8:26 AM
All right, I'll admit it. I'm in a little bit of trouble here.
My THESIS is due on Friday. I'm meant to be doing final revisions to the paper and I have been doing revisions, but I'm concerned that I might not be doing enough revisions, or the right revisions. The defense went well, but pretty much my entire panel said something to the effect of "Yeeeeeah, about Section 3..." Which, you know, is completely fair. I myself had been saying similar things before, but now that I've written it (and presented a good chunk of it at MIT5) I feel like it oughta be in there. Maybe not all of it the section I wrote using the Clive Cussler/Breck Eisner Sahara fiasco as an argument for why transmediation can be better than adaptation for popular series wound up, I think quite appropriately, on the cutting room floor but the "Radial Maps and Mike Mignola's Hellboy" bit does, I think, offer some good models for ways to think about modeling transmedia applications and then capitalizing off of those models.

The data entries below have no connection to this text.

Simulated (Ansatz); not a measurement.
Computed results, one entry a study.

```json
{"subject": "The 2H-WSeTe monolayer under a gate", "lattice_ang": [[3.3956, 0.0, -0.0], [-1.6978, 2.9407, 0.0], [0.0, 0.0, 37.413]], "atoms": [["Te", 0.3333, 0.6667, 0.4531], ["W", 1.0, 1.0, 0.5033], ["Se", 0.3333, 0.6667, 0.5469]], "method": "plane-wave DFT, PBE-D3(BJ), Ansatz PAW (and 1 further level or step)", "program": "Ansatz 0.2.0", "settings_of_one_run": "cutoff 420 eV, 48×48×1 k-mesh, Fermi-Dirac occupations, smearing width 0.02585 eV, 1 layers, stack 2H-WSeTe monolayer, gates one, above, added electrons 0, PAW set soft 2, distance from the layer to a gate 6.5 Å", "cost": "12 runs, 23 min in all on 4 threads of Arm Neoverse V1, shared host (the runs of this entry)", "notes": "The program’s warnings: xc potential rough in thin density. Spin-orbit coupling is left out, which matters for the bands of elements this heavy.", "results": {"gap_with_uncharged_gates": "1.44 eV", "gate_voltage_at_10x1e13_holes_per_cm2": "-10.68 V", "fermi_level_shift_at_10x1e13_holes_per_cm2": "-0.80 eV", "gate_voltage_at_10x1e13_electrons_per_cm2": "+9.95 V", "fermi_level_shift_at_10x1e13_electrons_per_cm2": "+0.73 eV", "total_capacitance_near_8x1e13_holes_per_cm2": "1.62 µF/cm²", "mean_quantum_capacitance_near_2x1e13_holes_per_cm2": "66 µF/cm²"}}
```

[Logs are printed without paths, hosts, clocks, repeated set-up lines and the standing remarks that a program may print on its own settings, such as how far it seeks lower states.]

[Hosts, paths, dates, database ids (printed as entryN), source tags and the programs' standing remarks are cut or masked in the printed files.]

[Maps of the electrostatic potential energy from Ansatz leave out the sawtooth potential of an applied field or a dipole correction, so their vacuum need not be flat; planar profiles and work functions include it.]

Which brings me to the trouble. I'm waiting to hear back from one of my committee members so I can incorporate his edits into what I give the others but if he comes back saying something like "you need another 15 pages' worth of thinking here in Section 3," I'm sunk. Because, as I noted last week, I have hit the Wall. Were I a cartoon character my face would be smushed flat as a pancake, my body would be flattened out and I would be wobbling around like a piece of paper trying to stay upright as I teetered about on 2-D feet. I'm sure I'll have more to say about transmedia storytelling later, but right now my conceptual tank is empty. I remember feeling this way after wriitng my research paper for C3, that all my thoughts on the subject have been wrung out of me, leaving me struggling to reinflate like a crushed stress toy. I'm hoping up to Heaven that I don't hear "Fifteen more pages," because if I do, my inevitable response will be, "Uh, I got nothin'..."
I suppose I should clarify part of the trouble isn't that I have nothing, it's that what I have to say is way outside the scope of this document at this point. If I were to turn the THESIS into a book (which is, admittedly, still part of my grand scheme), then my next steps will be to further develop my thinking about what goes into a transmedia franchise and in what order. I'll probably interview creators working in each media type (as well as a couple working across media types) and find out what they've found the strengths and weaknesses of each media type to be. I'd talk about how those strengths and weaknesses might help determine what type of media to use when first starting a transmedia franchise (books are cheaper, movies have bigger audiences, television is omnipresent, games are interactive, etc.). I'd create more graphs. Basically, I'd keep going the way I'm going, but I still think all of this complexity is book-level stuff, or doctorate-level stuff, not Master's-level stuff. There's plenty yet to do, but I don't have the juice to do it now and this isn't the right time for it. Scope, people it's all a matter of scope.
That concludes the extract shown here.